What Is a 2-Phase Stepper Motor?
A 2-phase stepper motor consists of two phases, A and B, and is a type of motor that precisely controls the rotational angle and speed with pulse signals. It operates by rotating a fixed angle with each pulse, similar to the second hand of a clock, known as the basic step angle. The motor’s structure allows magnetic poles to form each phase, affecting the control method and operational angle per pulse.
Applications of 2-Phase Stepper Motors
2-phase stepper motors are instrumental in various applications requiring precise motion control, including clocks, industrial machines, robots, printers, slot machines, and camera lenses. They excel in applications needing synchronized motion with pulse signals but are not suited for heavy-load environments.
Principle of 2-Phase Stepper Motors
Stepper motors operate on set rotational speeds over time, known as operation patterns. These include a self-starting operation for constant speed rotation and manual operation patterns for gradually increasing speeds, forming a trapezoidal speed versus time graph. Motor performance is influenced by its characteristics, the mass of the object, the power supply, and the wiring method.

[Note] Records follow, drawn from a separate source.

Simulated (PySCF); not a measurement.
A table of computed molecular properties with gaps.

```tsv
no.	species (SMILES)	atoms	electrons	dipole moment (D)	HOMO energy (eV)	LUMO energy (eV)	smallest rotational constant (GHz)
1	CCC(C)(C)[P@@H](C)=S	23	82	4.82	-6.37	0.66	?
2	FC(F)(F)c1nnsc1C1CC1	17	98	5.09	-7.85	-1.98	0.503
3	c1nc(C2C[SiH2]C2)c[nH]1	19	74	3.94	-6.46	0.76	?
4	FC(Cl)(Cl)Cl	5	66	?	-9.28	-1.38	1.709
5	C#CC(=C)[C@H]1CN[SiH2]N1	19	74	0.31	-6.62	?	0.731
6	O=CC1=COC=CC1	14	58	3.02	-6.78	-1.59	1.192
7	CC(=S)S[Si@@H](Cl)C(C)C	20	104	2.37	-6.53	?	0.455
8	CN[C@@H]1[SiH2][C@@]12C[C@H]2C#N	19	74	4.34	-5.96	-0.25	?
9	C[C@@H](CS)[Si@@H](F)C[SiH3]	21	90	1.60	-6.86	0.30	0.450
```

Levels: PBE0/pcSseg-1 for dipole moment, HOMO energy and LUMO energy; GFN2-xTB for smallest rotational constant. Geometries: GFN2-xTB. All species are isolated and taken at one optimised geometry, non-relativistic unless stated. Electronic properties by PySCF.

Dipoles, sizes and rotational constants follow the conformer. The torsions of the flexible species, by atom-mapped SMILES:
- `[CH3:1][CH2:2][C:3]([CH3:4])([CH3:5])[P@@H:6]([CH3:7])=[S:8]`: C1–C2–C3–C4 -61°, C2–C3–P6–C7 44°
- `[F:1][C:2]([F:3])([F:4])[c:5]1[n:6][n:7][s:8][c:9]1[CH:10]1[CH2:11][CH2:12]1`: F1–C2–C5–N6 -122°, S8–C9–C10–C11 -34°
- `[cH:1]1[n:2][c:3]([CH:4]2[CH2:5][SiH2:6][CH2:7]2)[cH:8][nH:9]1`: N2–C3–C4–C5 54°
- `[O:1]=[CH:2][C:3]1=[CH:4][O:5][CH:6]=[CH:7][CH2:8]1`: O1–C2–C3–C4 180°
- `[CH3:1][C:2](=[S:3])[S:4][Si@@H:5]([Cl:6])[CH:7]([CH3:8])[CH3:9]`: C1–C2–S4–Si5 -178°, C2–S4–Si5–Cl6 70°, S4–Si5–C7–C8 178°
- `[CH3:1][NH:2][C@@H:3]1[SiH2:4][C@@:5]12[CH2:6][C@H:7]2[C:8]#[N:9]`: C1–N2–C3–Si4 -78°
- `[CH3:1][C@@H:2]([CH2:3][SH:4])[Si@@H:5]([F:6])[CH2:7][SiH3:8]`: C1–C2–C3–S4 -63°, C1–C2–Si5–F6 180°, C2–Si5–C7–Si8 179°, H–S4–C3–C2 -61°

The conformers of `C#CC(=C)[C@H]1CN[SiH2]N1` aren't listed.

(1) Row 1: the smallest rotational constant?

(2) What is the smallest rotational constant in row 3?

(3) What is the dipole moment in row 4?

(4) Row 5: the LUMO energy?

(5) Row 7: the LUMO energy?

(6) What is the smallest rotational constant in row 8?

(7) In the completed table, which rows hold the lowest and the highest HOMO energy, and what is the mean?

Types of 2-Phase Stepper Motors
2-phase stepper motors vary in design and functionality:
1. VR Motor Type
Characterized by an iron rotor and multiple convex teeth on both rotor and stator, though less common today.
2. PM Motor Type
Features a permanent magnet rotor and stator windings at 90-degree intervals, with a limit of about 20 poles due to magnetization spacing.
3. HB Motor Type
Includes a cylindrical magnet on the shaft, with two rotors offset by half a pitch and stator windings arranged every 90 degrees.
Wiring Methods of 2-Phase Stepper Motors
The performance of 2-phase stepper motors significantly depends on the wiring method:
1. Bipolar Wiring: Allows current to flow in both directions through the motor windings, offering higher torque but requiring a more complex drive circuit.
2. Unipolar Wiring: Directs current in a constant direction through two windings, simplifying the drive circuit at the expense of reduced torque.